Elliot Washor "Are you with me now?"4.2.21

You can always have more than nothing.- A takeoff on the Mad Hatter

In his latest brief Anthony Carnevale talks about the 15 million infrastructure jobs being created over ten years for people with no more than a high school education. The training for those jobs will be about six months. I hopeful that a good living wage is attached to those jobs or the Mad Hatter will strike again.

 

Harbor Freight Fellows Initiative


"Less is only more when more is no good." Frank Lloyd Wright and more Harbor Freight Fellows is good.
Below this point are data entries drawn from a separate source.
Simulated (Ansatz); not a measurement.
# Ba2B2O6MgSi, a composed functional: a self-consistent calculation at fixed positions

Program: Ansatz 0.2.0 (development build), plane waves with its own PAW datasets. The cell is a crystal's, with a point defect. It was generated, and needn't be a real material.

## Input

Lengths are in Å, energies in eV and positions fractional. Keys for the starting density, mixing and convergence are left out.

Last week, I had a talk with Beth White about mentors and the reciprocity in the relationship between mentors and Fellows. One of Beth’s comments from a mentor that we have heard many iterations of is: “I get out as much as I put in.” This year, we are putting an emphasis on the mentor in the HFF evaluation that Scott is doing. I’m eager to see what we hear from mentors and how that influences our program going forward.

Kurt is continuing to develop the HFF work around the marine trades. HFF Maddie is now down in Florida. She started her voyage from Newport, RI on the Oliver Hazard Perry. We are hoping that next year, a crew of BPL students interested in the marine trades goes down. A major part of this work is: How to remove barriers and achieve access through the HFF initiative and what we measure?

 

Carrie, David and I had meetings with the EON – AR/VR organization and at our Wednesday meeting Carrie facilitated a conversation about where all of this work may lead. We all felt it has loads of potential for all sorts of students doing all sorts of work including Project Insight and HFF. From student productions to ways to practice skills, we can use EON in ways where students can explore and enhance their skills and interests. We have time to figure this out with the 1,000 licenses for students we were granted that also includes training for staff.


I spent a good amount of time with our students as well as putting in time developing new connections for BPLiving. Students are really putting out lots of social media from podcasts to webinars. Isary and Andrea are with them as the volume increases and quality improves. Today, the Skunk Works team met around the next upcoming weekly challenges around the ACLM’s six measures.


Then, I was off to Jay Deming’s exhibition. Jay is a student at Nashville Big Picture. Among other things he put together a great video on exercise and perseverance. It will be posted next week on BPLiving. I don’t want to give the story away here. Next year, Jay will be going to Auburn where he will pursue work in human services and will be playing D1 Basketball.

Later in the day, I had a meeting with Dr. Elizabeth Hammer, professor at Xavier. We discussed her college students working with students at the Living School in New Orleans around healthy lifestyle measures. There are loads of initiatives that can come out of this relationship with Xavier as an in-road into doing joint work with other HBCU’s and BPL schools.


 

Shirley A. Chisholm Center for Equity Studies


A few weeks ago, Andrew arranged a talk for me with La Tasha Brown. Latasha is the Program Manager of The Shirley A. Chisholm Center for Equity Studies. The Center’s work examines of the connections between historical racism and today’s structural inequities aiming to create opportunities for underserved communities, and to achieve equity through education. We had lots to discuss including our school in Barbados, where Shirley Chisholm’s family lived before coming to Brooklyn and my connection to Shirley Chisholm from my youth. It was a great talk that went in a number of different directions that we are following up on. One important one we discussed, was around the inequities of standardized testing and how our work with the International Big Picture Learning Credential addresses racial inequity by shifting the focus off narrowly prescribed, culturally-bound assessment, in favor of transparent, personalized methods for capturing and representing student learning and achievements. The Shirley A, Chisholm Center for Equity Studies is part of the SUNY system. I sent La Tasha info on IBPLC in the hopes that SUNY will do something similar to what the University of Melbourne did in warranting the IBPLC so, it can be used here in place of standardized testing used to gain admissions to colleges.

 

B-Unbound

Next week Javier and will be doing a screening for B-Unbound. Our B-Unbound meetings this week were filled with the excitement and energy of doing something new. We are doing lots of in-house work in preparation for a release of all that the B-Unbound community will entail on May 20th.

Spring is here! This week on one of my walks, I spotted three fox pups.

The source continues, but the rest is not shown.